Thursday 8 December 2011

Dispatch: Foreign Interventions and Jihadists in Somalia



Analyst Mark Schroeder discusses recent clashes in Mogadishu and the status of jihadists and foreign military forces in Somalia.
VIDEO TRANSCRIPT:
African Union peacekeepers clashed Dec. 8 with Somali jihadists in Mogadishu. Fighting in the Somali capital is just one theater of conflict in the country, and while Somali insurgents have in recent days reportedly sent reinforcements from nearby Mogadishu to the capital in addition to reactivating fighters there, significant developments are also occurring in southern and central Somalia.

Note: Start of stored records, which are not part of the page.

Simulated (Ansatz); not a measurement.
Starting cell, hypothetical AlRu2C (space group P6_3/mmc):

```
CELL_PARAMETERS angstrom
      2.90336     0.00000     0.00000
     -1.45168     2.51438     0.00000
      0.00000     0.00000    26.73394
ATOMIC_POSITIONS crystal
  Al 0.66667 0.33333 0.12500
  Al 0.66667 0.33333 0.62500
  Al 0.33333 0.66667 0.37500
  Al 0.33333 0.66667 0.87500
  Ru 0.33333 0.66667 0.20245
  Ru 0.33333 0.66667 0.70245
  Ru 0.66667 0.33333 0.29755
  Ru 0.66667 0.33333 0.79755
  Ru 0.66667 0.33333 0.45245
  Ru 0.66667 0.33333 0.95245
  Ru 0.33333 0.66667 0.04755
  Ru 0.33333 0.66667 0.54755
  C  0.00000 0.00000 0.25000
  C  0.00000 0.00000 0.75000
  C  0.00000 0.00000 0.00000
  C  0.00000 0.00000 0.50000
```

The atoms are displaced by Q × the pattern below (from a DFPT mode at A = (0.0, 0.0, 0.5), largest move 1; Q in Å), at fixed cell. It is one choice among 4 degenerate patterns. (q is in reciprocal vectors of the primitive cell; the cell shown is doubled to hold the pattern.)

The African Union peacekeeping mission in Somalia, AMISOM, still comprises about 9,000 troops, drawn from Uganda and Burundi. Kenya’s government on Dec. 7 voted to integrate their forces, numbering perhaps 4,000, into the Somali mission. The Kenyan development is not, however, to mean a material change in the disposition of Kenyan forces, who in October launched an intervention in southern Somalia. Despite their intervention going on two months, the Kenyans have not progressed beyond occupying a buffer zone along their border with Somalia. The Kenyan troops are likely to remain maintaining a cordon across their border with Somalia, and not to redeploy to Mogadishu, or elsewhere in the country. The redesignation as an AMISOM element is more likely a strategic move by Nairobi for political and propaganda purposes, as well as to acquire donor funding for the cost of their intervention.
While the Kenyans try to hold down a cordon area along the southern Somali border, the Ethiopians are engaged in central Somalia making sure their cordon buffer is holding. Ethiopian forces are crossing back and forth to towns such as Beledweyne and Dusa Marreb to coordinate with pro-government Somali militia proxies.
Somali jihadists are thus facing hostile operations occurring in three parts of the country: the Kenyans in southern Somalia; the Ethiopians in central Somalia; and AMISOM in Mogadishu.
At this point, however, the forces hostile to the Somali jihadists are not converging. All three elements of foreign forces are operating within their respective zones and have not pushed beyond and into the heart of Somali jihadist territory.
Somali jihadists have not stood static amid hostile operations against them. The Somali fighters have, however, made moves that have entrenched their practical and ideological factions. While Al Shabaab transnationalist jihadists have made moves to reinforce their troop levels in their stronghold city of Kismayo, recruiting fresh youth and adult supporters from along the southern coast of Somalia, the nationalist factions days ago formed a new entity, called the Somali Islamic Emirate, to defend their strongholds in south-central Somalia against hostile forces. Led by former top Al Shabaab leaders, the new Somali Islamic Emirate, led by Sheikh Hassan Dahir Aweys and Mukhtar Robow abu Mansur, have adopted a tried and tested tactic of waging a propaganda campaign to rally new forces to defend Somalia against a perceived foreign-led aggression.
Somali jihadists are not likely to win back lost territory in Mogadishu, given that AMISOM, with its current troop level of 9,000, are likely to be reinforced when additional peacekeepers committed by countries like Djibouti and Sierra Leone arrive.
But Al Shabaab, and this means to include the new jihadist group known as the Somali Islamic Emirate, are likely to continue to demonstrate remarkable resilience at surviving amid concerted military efforts to defeat them. Al Shabaab, or the Somali Islamic Emirate, understand their military strengths and weaknesses: that guerilla warfare is their means to survive, and that declining battle, even if this means abandoning an urban stronghold – even a city as important to them as Kismayo – is what they will do in order to reorganize and renew their insurgency.
The longer that neighboring countries, such as Kenya and Ethiopia, intervene without achieving a breakpoint success, Somali jihadists of all stripes will be able to mobilize popular support, and use this to sustain their insurgency.